United States of Love
The year is 1990, just months after the fall of the Berlin Wall and the beginning of the dissolution of the USSR. This brand new post soviet era doesn’t only provide wonderful muted colors, austere landscapes and architecture, visually stunning winter scenes but also reflects a period of immense change. Director Thomas Wasilewski almost successfully presents how these changes play out in the lives of four women and their inner world in a transitional period in recent Polish history.
The film starts with Agata; married with a teenage daughter she possesses an unassuming natural beauty. Her beauty is rather icy; blonde hair, translucent skin, you never see her smile. Played masterfully by Julia Kijowska; Agata is deeply unhappy, stuck in an unwanted marriage, rebuffing her doting husband at every possible corner; dismissing him, undermining him, continuously rejecting his sexual advances. Instead she develops an intense, crush on the local priest. There are subtle hints that the priest is aware of her feelings, but nothing is ever said. Agata is excited but at the same time disturbed by her own feelings. We see Agata showing up at his residency, spying on him having a shower Perhaps the priest is a welcomed distraction to her boredom or may even represent the forbidden, the unattainable; there is no chance of an affair happening and therefore her crush is safe.
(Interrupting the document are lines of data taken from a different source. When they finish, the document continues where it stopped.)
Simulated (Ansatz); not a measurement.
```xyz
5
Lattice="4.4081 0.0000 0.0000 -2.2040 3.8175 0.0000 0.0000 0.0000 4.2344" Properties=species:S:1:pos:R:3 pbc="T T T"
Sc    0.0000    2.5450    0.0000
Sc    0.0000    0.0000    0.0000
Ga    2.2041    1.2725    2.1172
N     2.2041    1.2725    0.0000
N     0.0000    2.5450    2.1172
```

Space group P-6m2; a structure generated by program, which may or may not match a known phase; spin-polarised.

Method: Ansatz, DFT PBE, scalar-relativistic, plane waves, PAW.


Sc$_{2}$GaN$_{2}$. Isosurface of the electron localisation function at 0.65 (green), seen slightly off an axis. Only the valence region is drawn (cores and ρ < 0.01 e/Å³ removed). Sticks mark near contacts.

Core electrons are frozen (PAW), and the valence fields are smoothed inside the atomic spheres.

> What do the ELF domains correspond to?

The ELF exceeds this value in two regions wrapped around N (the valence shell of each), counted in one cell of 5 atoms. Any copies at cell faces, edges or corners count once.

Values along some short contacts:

We see no resolution to Agata’s conundrum as the story swiftly and abruptly shifts focus on to Iza, a chain smoking headmistress at the local school. Played by Magdalena Cielecka, Iza is perhaps a more severe, desperate individual. Living her life as the other woman for over six years to Karol, who we are introduced to at his wife’s funeral. Just when Iza thought her relationship with Karol would be officially starting, he decides to end it. Driven to the brink of madness, Iza becomes unhinged, spiraling out of control, dying to get Karol back. She shows up at his flat uninvited; confides to his oblivious daughter about their affair and a furious Karol shows up at her flat and brutally punchs her in the face. In return, Iza accidentally kills Karol’s daughter instead. Whether her death is intentional or not, Wasilewski does not tell us and instead he once again changes the focus on to Renata.
Renata is a quirky older lady, who lives alone with an unusual company of numerous tropical birds amongst a plethora colorful tropical plants in her living room. Renata works as a teacher at Iza’s school and develops a crush on the dance teacher, Marzena, who also her neighbour. Whether the crush is sexual we are unsure as Wasilewski hints to Renata’s sexuality in a very oblique manner. Maybe Renata’s crush is of the school girl kind, where its more an aspirational desire rather than a sexual one. Or perhaps like Agata, Marzena provides a pleasant to distraction. Marzena kindly indulges Renata’s subtle advances and attention seeking; innocently looking at the relationship as purely platonic; unaware of Renata’s deep emotional investment in it.
Marzena’s screen time is much more brief in comparison. The younger sister of Iza she is a former pageant beauty and perhaps the lack of modelling opportunities at the time of her crowning, she opted to become a dance teacher instead. In the film’s final scenes, we get a glimpse of Marzena’s residual modelling ambitions when she falls into a trap of a dodgy photographer who comes round to her house to take picture but instead spikes her drink and molests her.
The residential apartment block, the swimming pool, the school building, the barren snowy landscapes; they are so banal and ordinary but yet so aesthetically pleasing to the eye. Everything is brushed with an understated gorgeous charcoal, grey and dirty-white colors, emblematic of the 90s post-modern photography and film; specifically, that grungy, deconstructed feel of the time. Reminding of work by photographers such as Corrine Day, Jürgen Teller, Terry Richardson but also film makers such as Jane Campion and Larry Clark.
The film however lacks a certain cohesiveness; the blending of the stories with each other is clumsy. Wasilewski chose to have four concise stories, four perspectives that are related and separate at the same time. This proves challenging when one we see one character as the focal point in one scene and then they almost disappear becoming an extra in another. It may not have been so problematic if there was more overlap between the stories and characters. Furthermore, Agata’s story strand which was given particular length proved a little boring at points, mostly due to the fact that we didn’t know what Agata’s real issues where. Was it her crush on the priest? her unhappy marriage? a mid-life crisis? We don’t get the real cause of her sadness, leaving viewers unable to sympathize and then Wasilewski chooses to end the story with very little explanation.
All four actresses are of a very high caliber; we get a sense of each of their character instantly; showcasing their excellence at what they do. Wasilewski paints stunning, if bleak filmic scenes which are breathtaking and also has a great ability to present detailed complete characters. However, when it comes to the plot he leaves too much to the viewers discretion; there are numerous hints to things but very little clear facts. He provides no answers to the countless questions that he poses. The film though is highly watchable and the characters are its greatest pull; focusing in on more on the pathos and rejection that their love brings; just like the monotone landscapes and buildings, it is a bleak view of the human condition.